Improve testing through sampling

Status

Accepted

Context

Problems

How can we catch more errors before reaching production, in local testing and CI?
How can we allow data scientists to run the modelling stage on subsets of the production data?

User context

Running the full pipeline in production currently takes 12 hours given the volume of data it processes. We are looking for options to allow data scientists and engineers to iterate faster on their code or modelling changes.

The current infrastructure uses a Data Fabricator class to fabricate synthetic data following the same schema as production data. This synthetic data is then used in the test pipeline that can be run locally and used in the CI.

The Data Fabricator allows for capturing a wide range or errors, but it is not perfect. At various occasions it fails to detect errors due to drifts between:

Synthetic and real data
Local and cloud environments setup

After discussion with the team, these are the most common issues that seem to arise in production without being caught in the test pipeline:

Issue	Importance	Description	Why is it not covered in tests	Mitigation
1. Normalization API	High	The normalization API can fail to normalize some ids and return a null. A few nulls can be handled, but too many and the modelling stage will fail. This usually happens 10 hours or so after the start of the pipeline, and can be caused by the parameters used to configure the API.	Data drift: the test pipeline uses a mock of the normalization API.	None
2. Gap between fabricated data and production data	High	The biggest issue in that space is related to non-nullable columns in fabricated data, while being nullable in production.	Data drift: fabricated data doesn't represent production data accurately.	Manually update fabricator parameters
3. Pre-processing pipeline	Medium	The pre-processing pipeline can fail with some manually typed data sources.	Environment drift: the test pipeline doesn't run pre-processing.	None
4. Kedro local Memory dataset	Medium	The production pipeline can fail as it cannot reach a memory dataset computed in a previous stage.	Environment drift: the test pipeline is sharing memory between stages, but the production environment is not.	None
5. Incorrect source files	Medium	Either the files can be outdated, or their file paths can be incorrect when running the production pipeline.	Environment drift: the test pipeline doesn't use the same files as production.	None
6. Out Of Memory	Low	Memory errors will make the production pipeline fail. They often arise in Neo4J. Restarting the pipeline usually solves the issue.	Environment drift: the test pipeline does cover out of memory failures.	None

There is already work in progress to take care of the environment drift between fabricated data and production, which should address issues 4 and 5.

Technical context

We are using the Kedro framework which easily allows to run specific nodes of the pipelines in different environments.

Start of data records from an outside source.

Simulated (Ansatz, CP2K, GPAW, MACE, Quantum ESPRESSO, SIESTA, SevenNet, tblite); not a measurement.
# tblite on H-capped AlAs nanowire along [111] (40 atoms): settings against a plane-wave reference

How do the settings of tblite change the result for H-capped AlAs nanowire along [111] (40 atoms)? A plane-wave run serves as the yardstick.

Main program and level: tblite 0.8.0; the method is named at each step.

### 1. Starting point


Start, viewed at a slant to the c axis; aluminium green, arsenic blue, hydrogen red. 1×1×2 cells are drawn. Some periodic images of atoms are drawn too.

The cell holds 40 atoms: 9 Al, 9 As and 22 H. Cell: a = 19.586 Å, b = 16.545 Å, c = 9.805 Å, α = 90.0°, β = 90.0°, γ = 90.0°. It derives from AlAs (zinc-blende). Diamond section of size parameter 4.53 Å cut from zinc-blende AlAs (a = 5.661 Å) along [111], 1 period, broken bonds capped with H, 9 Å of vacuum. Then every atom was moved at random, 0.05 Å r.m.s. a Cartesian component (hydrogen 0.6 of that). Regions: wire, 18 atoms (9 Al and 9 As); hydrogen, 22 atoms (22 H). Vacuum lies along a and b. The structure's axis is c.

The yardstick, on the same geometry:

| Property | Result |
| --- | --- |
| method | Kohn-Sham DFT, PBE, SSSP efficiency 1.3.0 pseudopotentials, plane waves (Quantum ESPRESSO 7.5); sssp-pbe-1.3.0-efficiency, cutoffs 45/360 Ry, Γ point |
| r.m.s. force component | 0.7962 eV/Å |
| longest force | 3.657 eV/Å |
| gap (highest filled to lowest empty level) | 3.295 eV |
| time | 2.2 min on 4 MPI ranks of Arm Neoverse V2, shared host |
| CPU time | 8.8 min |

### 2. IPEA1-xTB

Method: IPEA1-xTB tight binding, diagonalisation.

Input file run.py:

The data sources consists of knowledge graphs, tabular data or key value pairs. When testing with a subset of a knowledge graphs, as they comprise nodes connected by edges, we would like the subset to be representative of the whole graph.

We would like to abstract the sampling of the data to allow for different strategies depending on the user's needs. Ideally, we would want data scientists to define their own strategies.

We would like to persist as little sampled data as possible to limit the risk of dataset invalidation issues.

We would like to keep any sample pipeline runtime below 30 minutes to allow for fast feedback and low cloud costs.

Decision

Mitigation: improving the data fabricator

Update data fabricator parameters to better represent production data (especially nullable columns).
Write a script to semi-automatically update the fabricator's parameters based on production data.

Short term: run the pipeline on a sample of production data

What is the sampling logic?

We would like to get a sample of the full knowledge graph. We would like this sample to keep the same proportions of ground truth pairs for the ML models to work.

Ultimately, the sampling logic will be abstracted out as a parameter to allow users to create their own custom logics.

How does sampling integrates with the pipeline?

We want to sample the output of the integration pipeline, for it to be used in following stages - everything from embeddings.

Outputs of the sampling pipeline We will only sample and persist the nodes and edges of the knowledge graph as it is the biggest data source. This way we limit the number of persisted files to maintain, and rely on inner joins to propagate the sample to the other data sources.

Inputs of the sampling pipeline The inputs of the sampling pipeline are the integrated knowledge graph nodes and edges, as well as ground truth pairs.

How to set this up in Kedro?

A sample can be created by running the command kedro run -e sample -p create_sample, this command will populate the sample environment with the sampled data.

To run the pipelines with sampled data, we can run the command kedro run -e sample -p test_sample which runs the the pipeline from the embeddings stage.

Consequences

We can now iterate faster on code and model changes and catch more errors before reaching production. This increases productivity among engineers and data scientists.